Two of the acronyms most frequently used by physicists in the UK celebrate their fourth birthdays this month. Between them the EPSRC and PPARC fund most of the research projects performed by physicists in UK universities. The remit of the Particle Physics and Astronomy Research Council (PPARC) is self-explanatory, while the Engineering and Physical Sciences Research Council (EPSRC) supports most other areas of physics, with a few exceptions such as biophysics. The two councils have approached their tasks in very different ways and with varying degrees of success. In this month’s Physics World Ken Pounds, the outgoing chief executive of PPARC, describes how crisis management often had to take priority over scientific leadership. Sometimes this was caused by circumstances outside of his control, mainly fluctuations in subscriptions to international bodies such as CERN and the European Space Agency. A related problem was the fact that the council’s domestic budget – effectively the money it has to support experiments that use facilities it has already paid for – was falling in real terms, while the scientific opportunities open to particle physicists and astronomers were multiplying. This continues to be a problem.
After a sometimes torrid spell in office – the council supports the work of two vigorous, well organized and vocal communities – Pounds and PPARC have recently been able to devote more time to scientific leadership. A major challenge for Pound’s successor, Ian Halliday, will be to convince the government that the science in PPARC’s “road map” is just too exciting and too important not to be funded properly. Halliday has also identified two other priorities: career structure for postgrads and postdocs, and the need to take more risks in research.
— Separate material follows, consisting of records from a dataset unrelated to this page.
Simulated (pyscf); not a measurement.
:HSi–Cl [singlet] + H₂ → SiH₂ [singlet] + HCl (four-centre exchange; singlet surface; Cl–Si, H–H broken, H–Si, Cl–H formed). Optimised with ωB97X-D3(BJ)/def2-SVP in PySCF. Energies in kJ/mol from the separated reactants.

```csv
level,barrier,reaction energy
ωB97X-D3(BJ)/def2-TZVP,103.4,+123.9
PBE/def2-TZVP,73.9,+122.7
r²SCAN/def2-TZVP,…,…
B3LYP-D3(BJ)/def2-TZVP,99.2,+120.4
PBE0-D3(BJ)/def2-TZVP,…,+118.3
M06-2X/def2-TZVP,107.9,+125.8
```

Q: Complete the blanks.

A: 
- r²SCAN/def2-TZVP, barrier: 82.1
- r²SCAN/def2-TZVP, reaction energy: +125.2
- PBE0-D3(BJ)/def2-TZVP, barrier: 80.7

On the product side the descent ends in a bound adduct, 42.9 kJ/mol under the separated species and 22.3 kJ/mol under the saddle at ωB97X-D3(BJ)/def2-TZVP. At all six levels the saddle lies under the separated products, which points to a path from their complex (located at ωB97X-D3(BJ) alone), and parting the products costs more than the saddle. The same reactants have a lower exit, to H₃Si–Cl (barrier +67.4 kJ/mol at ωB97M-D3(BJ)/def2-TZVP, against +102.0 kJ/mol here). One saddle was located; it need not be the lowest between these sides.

What chance success? The UK’s new science minister, John Battle, has already visited CERN and the UK’s dark matter experiment, and seems to have been impressed by both. It is to be hoped that this, coupled with Battle’s enthusiasm for science that appeals to the public imagination – and PPARC’s certainly does – will bode well for particle physics and astronomy in the UK. The EPSRC is a very different beast. It currently funds researchers working on everything from the theory of Bose-Einstein condensates to engineering for manufacturing. In addition it is also expected to fund research that will lead to the creation of wealth, and to have closer links with industry than PPARC. Physicists still receive more from the council than their colleagues in other departments, but the gap is narrowing. And although many physicists are quick to criticize the council in private, they are reluctant to do so on the record.
There are contradictions at the council as well. Policy seems largely to be dictated by two panels – buoyantly called TOP and UP – but these panels seem to operate like black boxes, a process that is sure to intrigue and infuriate curious physicists. Moreover, it is obvious that these panels have a low opinion of the council’s physics programme. Yet when the EPSRC set up evaluation panels to look at the quality of the research that it funds, large parts of the physics programme were found to be world leading. There is no doubt, however, that the council wants to see the programme move in new directions, and physicists would be foolish to ignore strong hints about the need for more innovative ideas and better links with industry. Whether the best way to achieve this is the way suggested by the council’s chief executive – a new direction drawn up by one or two leading physicists – is less clear. Such an approach might serve a university department rethinking its priorities but is ill-suited to a community of hundreds of researchers across more than 40 universities.
The EPSRC also takes a dim view of the breadth of the current physics programme. But surely this breadth is a good thing. By all means cut those areas where there is only scope or hope of incremental progress, but given that the programme does not include particle physics, astronomy and many areas linked to electronics and optics, there is little need to focus further. Indeed, the message from both sides – the council and the researchers – seems to be that the other side could do better.